Women in Leadership and Equipment Finance at Oakmont Capital Services
“I also cannot forget to acknowledge the women that paved the way before me to allow women to have a voice and successful careers in our society. There is much more work to be done, but we can all carry the torch and lift others up to continue to move in the right direction.“
– Kayla Perlinger, CLFP & VP Syndications
Diversity, equity, and inclusion are crucial for any organization to thrive. According to Forbes and a recent LinkedIn article, workplaces that embrace and employ diverse team members see increased levels of productivity, collaboration amongst coworkers, and a higher level of interest from prospective job candidates.
The leasing and loan sector is an emerging champion of this initiative. The Equipment Leasing and Finance Association (or ELFA), for example, not only has an ELFA Equality Committee focused on fostering an inclusive environment, but they’ve created a tool kit that fellow industry professionals can defer to as a guide on best practices. In November 2022, they also held the industry’s first Equity Forum in D.C.
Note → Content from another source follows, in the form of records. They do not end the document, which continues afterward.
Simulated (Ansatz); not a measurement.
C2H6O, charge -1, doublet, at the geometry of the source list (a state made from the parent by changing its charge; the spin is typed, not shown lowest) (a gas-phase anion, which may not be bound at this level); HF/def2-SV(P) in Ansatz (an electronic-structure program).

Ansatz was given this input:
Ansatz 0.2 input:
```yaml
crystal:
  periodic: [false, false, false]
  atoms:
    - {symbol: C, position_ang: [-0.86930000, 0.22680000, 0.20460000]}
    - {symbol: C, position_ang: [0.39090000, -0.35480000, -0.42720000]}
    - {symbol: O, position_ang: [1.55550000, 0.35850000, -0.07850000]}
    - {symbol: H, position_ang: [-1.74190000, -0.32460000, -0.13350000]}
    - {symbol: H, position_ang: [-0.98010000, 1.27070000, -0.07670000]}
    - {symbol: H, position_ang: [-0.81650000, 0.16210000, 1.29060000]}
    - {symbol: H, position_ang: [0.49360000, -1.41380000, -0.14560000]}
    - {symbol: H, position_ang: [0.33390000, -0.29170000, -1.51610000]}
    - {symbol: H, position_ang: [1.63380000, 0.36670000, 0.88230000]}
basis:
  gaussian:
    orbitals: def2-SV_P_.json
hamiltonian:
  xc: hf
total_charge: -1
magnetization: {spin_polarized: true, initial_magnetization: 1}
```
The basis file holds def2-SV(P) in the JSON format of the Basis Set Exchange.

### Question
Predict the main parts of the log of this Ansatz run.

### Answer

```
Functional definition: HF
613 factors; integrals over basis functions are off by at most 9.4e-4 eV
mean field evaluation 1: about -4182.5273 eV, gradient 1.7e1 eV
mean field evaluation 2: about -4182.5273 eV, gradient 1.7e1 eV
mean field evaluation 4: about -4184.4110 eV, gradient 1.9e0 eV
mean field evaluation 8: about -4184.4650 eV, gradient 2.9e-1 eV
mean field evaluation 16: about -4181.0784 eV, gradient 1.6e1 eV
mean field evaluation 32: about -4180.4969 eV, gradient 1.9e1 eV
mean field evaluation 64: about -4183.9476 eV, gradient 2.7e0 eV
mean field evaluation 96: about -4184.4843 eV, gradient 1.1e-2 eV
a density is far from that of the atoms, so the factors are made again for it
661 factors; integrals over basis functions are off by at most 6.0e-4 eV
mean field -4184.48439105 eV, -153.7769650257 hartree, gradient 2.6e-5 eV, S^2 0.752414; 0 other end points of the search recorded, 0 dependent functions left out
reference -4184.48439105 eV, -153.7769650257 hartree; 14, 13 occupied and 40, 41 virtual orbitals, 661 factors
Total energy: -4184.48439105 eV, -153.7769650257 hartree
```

Oakmont Capital Services is proud to have 13 female finance professionals serving in leadership roles throughout the organization. Their varying perspectives, industry experiences, and more have contributed to the success of their teams.
These 13 leaders include:
- Megan Zoba, OCS Founder and VP Documentation & Funding
- Kayla Perlinger, CLFP and VP Syndications
- Mikki Henkelman, CLFP and VP Credit & Risk
- Keara M Piekanski, MBA and Director of Marketing
- Tracey Elfering, CLFP and Documentation & Titling Manager
- Jen Foulds, CLFP and Funding Manager
- Sarah Olmscheid, Customer Service Manager
- Elise Linn, CLFP and Sales Manager
- Tatum Noreen, CLFP and Inside Sales Manager
- Tracy Schneider, CLFP and Finance Coordinator Supervisor
- Jodie Schimek, CLFP and Credit Supervisor
- Trista Stangler, Titling Supervisor
- Sara Birr, Documentation Supervisor
We sat down for a round table discussion where they each shared their experiences in the equipment finance industry, at OCS, and as a woman in the workplace. We asked the tough questions (and a few fun ones) with the hope of understanding their perspectives, in addition to gleaning guidance for up-and-coming professionals. Enjoy!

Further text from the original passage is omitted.